A building challenge giving secondary students hands-on experience of an apprenticeship is appealing to those looking to nail their career options straight out of school.
Teams from 14 secondary schools across the country are competing in the annual Build-Ability Challenge which sees them plan, design and build a project of their choice while sticking to a strict budget.
The challenge, which kicked off in May, is a key part of the Building and Construction Industry Training Organisation’s strategy to attract new apprentices and demonstrate the opportunities of a career in the trades.
The Build-Ability Challenge is designed to give students a head start on their apprenticeship, BCITO chief executive Warwick Quinn says.
“This year we redesigned the challenge to allow students to work on an approved project of their choice. This means work will align with the schools’ curriculums and complement learning happening within the school’s technology programme,” he says.
“Continuing from last year, the competition also integrates with the BCATS National Certificate, allowing students to earn unit and achievement standards — giving students a head start on their construction training.”

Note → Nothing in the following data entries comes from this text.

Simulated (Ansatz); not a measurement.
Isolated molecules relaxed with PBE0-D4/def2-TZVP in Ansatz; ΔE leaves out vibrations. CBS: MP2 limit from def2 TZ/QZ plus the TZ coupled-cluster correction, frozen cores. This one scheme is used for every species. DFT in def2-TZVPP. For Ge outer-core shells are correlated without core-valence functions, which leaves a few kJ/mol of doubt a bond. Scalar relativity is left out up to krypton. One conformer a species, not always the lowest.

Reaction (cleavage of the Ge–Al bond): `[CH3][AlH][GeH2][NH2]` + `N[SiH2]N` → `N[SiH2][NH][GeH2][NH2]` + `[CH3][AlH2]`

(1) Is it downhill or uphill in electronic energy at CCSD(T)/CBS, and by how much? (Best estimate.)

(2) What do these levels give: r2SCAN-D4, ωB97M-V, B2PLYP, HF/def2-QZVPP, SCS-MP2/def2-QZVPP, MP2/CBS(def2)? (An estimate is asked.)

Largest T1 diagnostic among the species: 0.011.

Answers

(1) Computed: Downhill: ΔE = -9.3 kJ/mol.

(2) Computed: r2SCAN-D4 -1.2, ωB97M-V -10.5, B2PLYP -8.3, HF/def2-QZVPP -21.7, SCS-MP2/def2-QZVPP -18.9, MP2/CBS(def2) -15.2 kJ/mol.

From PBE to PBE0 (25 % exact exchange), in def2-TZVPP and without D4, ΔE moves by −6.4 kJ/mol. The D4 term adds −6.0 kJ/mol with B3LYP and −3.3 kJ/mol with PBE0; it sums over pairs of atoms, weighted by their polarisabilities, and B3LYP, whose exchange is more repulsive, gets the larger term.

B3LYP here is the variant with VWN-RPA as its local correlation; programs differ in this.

The challenge, combined with the fact that an apprenticeship offers Kiwis straight out of high school the opportunity to “earn while you learn”, showcases an apprenticeship as a very attractive option for young New Zealanders looking to get a head start on their careers, Mr Quinn says.
“We are committed to supporting and empowering as many young New Zealanders as possible to pursue an apprenticeship, and offering a practical solution to the skills shortage in New Zealand’s construction sector.”
Seth Sutherland, a participant in the 2016 Build-Ability competition who is now working as a carpentry apprentice in Nelson, credits the Build-Ability Challenge with opening the door to this career for him straight out of school.
He says the challenge provided him with real, hands-on experience of what an apprenticeship would be like.
“I knew I was interested in an apprenticeship, but didn’t have much experience. When I heard about the challenge I jumped at the opportunity.
“The challenge really set me up for an apprenticeship. There was a real focus on the planning stage and working from plans, which was really helpful and something you don’t tend to cover in woodworking class.”
A year into his apprenticeship, Seth says he is really enjoying it, and would recommend it to other school leavers considering it as an option.
Throughout the challenge, students must consider how their project will make a difference to their community. At the end of the challenge, students will donate their projects to their school or an organisation of their choice.
In September, expert judges will decide the overall winners, and the People’s Choice category winner will be selected by online public voting.
The schools competing in the 2017 BCITO Build-Ability Challenge are Aotea College, Mercury Bay Area School, St Thomas of Canterbury College, Feilding High School, Ngaruawahia High School, Te Kauwhata College, Hamilton Boys High School, Otahuhu College, Waiuku College, Howick College, Rangitikei College, Whanganui City College, Marlborough Boys’ College and Rodney College.